Two Funerals, Fictional and Real: 5 October

A British Crash, if you haven’t read it yet, contains two sermons. (They are in a different type so you can easily skip them to carry on with the story.) The second sermon is an address at the funeral of a young woman who died in car crash. The text is ‘Rachel weeping for her children…’ This week I talked with a woman who has read A British Crash and didn’t like it. For her it has too many adjectives, too much needless description. But, she said, God had spoken to her through the book. How? Her name is Rachel. Her 13 year old daughter, a few years ago, was killed in a car accident. She had known the verse about Rachel weeping for her children. The fictional sermon pointed her to read on through the chapter to where it talks about God’s comfort too. Rachel told me she found the whole sermon very helpful.

Wow! How good to have been able to be of help to one person.

(see www.abritishcrash.co.uk )

On Friday I gave a real life funeral address for the mother of the best friend of my brother. Jo and her son Jon lived round the corner from where my brother and I grew up. With three years between my brother and me, we didn’t share any friends and I only knew Jo from a distance. Jon told me about her life, from a Yorkshire mining village, to suburban London where she was widowed shortly after Jon was born. Jon described Jo as lively, feisty, leading others in happy mischief, a lover of grand houses, ballet and opera. She was delighted to take part in a Carnival float as one of the nude models for the painter Toulouse Lautrec. Despite having secured flesh coloured body stockings, the float was deemed too risqué and never sailed the High Street. Jo was also a regular churchgoer for festivals, and the reading at her funeral was Psalm 23 from her own Bible.

On the way to the Crematorium, as, at mini roundabouts, every driver wanted to cut in between the hearse and the family car and no-one recognised this very special convoy, it occurred to me that being made to lie down in a field, even a nice green one, by still, placid, waters, was probably not Jo’s preferred paradise. Heaven as the new Jerusalem, walls gleaming like jasper and carnelian, the place of the great wedding feast, was more her glass of wine. The thought, the picture, felt like a gift from above and seemed to be well received.

Jo was a teacher. 10 years ago she received a letter.  ‘Have I found you? Are you the woman who became my favourite teacher over forty years ago? Oh! I do hope so… I have thought of you so many times over the years, always with admiration for your enlightened ways with children… You treated us with firmness and respect and just the right amount of fun… Not only did we have the very best teacher in the school we also had a teacher with style. You always dressed so beautifully – I could hardly wait to see the next new creation!… You also wore matching costume jewellery and that brings me to another delightful memory. You thrilled the girls by bringing into class jewellery you had tired of and shared these treasures amongst us. I still have a pair of your earrings!

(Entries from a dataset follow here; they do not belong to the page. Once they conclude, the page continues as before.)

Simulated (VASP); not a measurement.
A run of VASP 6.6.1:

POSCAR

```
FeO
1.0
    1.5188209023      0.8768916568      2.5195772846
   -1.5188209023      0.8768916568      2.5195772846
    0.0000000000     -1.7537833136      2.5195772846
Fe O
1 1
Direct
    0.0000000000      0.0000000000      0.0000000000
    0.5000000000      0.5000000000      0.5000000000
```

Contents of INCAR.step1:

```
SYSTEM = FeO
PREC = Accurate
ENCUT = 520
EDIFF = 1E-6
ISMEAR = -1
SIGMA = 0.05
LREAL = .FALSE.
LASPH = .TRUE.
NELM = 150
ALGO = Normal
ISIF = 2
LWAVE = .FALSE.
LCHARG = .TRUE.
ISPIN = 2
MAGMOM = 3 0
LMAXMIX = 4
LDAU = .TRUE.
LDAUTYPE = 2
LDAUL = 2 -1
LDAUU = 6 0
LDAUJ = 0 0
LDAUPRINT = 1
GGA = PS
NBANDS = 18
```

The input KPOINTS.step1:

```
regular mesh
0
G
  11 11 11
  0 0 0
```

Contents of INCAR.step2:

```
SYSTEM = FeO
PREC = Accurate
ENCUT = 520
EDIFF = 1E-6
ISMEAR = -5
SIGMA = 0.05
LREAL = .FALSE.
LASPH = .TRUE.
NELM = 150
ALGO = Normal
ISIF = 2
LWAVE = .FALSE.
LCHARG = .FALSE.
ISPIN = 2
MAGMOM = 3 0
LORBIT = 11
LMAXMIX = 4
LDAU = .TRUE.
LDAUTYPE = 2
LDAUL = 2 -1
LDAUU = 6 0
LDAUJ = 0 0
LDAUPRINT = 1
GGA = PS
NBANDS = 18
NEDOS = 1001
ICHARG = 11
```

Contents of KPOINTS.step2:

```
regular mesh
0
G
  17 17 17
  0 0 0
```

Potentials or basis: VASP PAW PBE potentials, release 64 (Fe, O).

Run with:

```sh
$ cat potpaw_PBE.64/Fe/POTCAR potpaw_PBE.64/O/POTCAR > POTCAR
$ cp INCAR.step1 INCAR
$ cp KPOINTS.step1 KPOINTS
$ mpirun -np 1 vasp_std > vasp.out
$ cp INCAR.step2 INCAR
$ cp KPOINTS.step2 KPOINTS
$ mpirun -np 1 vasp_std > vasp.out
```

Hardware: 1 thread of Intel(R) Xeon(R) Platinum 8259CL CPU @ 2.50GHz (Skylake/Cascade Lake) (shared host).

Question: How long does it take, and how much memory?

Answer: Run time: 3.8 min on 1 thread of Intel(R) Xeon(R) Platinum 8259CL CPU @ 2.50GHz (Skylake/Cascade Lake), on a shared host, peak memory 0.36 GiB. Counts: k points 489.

‘Sometimes during my first year at the secondary school, I plucked up the courage to visit you at school, accompanied by a friend. I wanted to tell you how much I missed you, but felt shy and out of place… I assumed you had retired from teaching and I had lost the chance of ever writing to you… [A few weeks ago, talking to a family friend] I told her how I wished I knew where you lived so that I could write to you. I couldn’t believe it when she said she thought you lived in … Street. How could I have been so stupid not to look through the local telephone directory?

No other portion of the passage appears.